The bipartisan, bicameral bill shuts down a legal “Bermuda Triangle” that currently allows law enforcement agencies to search Americans’ phones and laptops – including pictures, email, and anything on the device and possibly the cloud – when they cross the border without suspicion or a warrant. Press reports indicate these searches have spiked over the past year.
“The government should not have the right to access your personal electronic devices without probable cause,” Rep. Polis said. “Whether you are at home, walking down the street, or at the border, we must make it perfectly clear that our Fourth Amendment protections extend regardless of location. This bill is overdue, and I am glad we can come together in a bicameral, bipartisan manner to ensure that Customs and Border Patrol agents don’t continue to violate essential privacy safeguards.”

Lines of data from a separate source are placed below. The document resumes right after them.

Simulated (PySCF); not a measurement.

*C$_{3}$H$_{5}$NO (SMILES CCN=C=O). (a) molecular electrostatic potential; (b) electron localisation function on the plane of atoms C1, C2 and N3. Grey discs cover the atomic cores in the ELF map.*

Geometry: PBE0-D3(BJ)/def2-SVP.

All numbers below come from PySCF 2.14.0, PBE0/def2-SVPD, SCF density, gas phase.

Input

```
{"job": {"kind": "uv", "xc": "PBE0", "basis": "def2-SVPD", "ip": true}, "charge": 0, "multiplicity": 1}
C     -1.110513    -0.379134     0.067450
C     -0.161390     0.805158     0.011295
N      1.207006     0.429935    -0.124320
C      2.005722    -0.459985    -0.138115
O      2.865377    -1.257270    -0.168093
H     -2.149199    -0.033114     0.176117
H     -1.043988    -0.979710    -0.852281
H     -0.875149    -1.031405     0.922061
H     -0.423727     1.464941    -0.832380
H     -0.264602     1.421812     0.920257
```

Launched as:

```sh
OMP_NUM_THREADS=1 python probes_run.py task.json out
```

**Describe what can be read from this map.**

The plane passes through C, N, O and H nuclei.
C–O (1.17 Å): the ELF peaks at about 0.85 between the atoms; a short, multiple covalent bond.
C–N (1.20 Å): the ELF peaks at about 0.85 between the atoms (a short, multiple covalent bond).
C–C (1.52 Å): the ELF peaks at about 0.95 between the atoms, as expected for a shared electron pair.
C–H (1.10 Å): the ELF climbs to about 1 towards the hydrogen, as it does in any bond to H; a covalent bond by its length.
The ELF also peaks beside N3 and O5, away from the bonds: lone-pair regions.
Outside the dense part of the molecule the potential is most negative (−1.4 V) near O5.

The government has asserted broad authority to search or seize digital devices at the border without any level of suspicion due to legal precedent referred to as the “border search exception” to the Fourth Amendment’s requirement for probable cause or a warrant. Until 2014, government claimed it did not need a warrant to search a device if a person had been arrested. In a landmark unanimous decision, the Supreme Court (in Riley v. California) ruled that digital data is different and that law enforcement needed a warrant to search an electronic device when a person has been arrested.
This bill recognizes the principles from that decision extend to searches of digital devices at the border. In addition, this bill requires that U.S. persons know their rights before they consent to giving up online account information (like social media account names or passwords) or before they consent to give law enforcement access to their devices.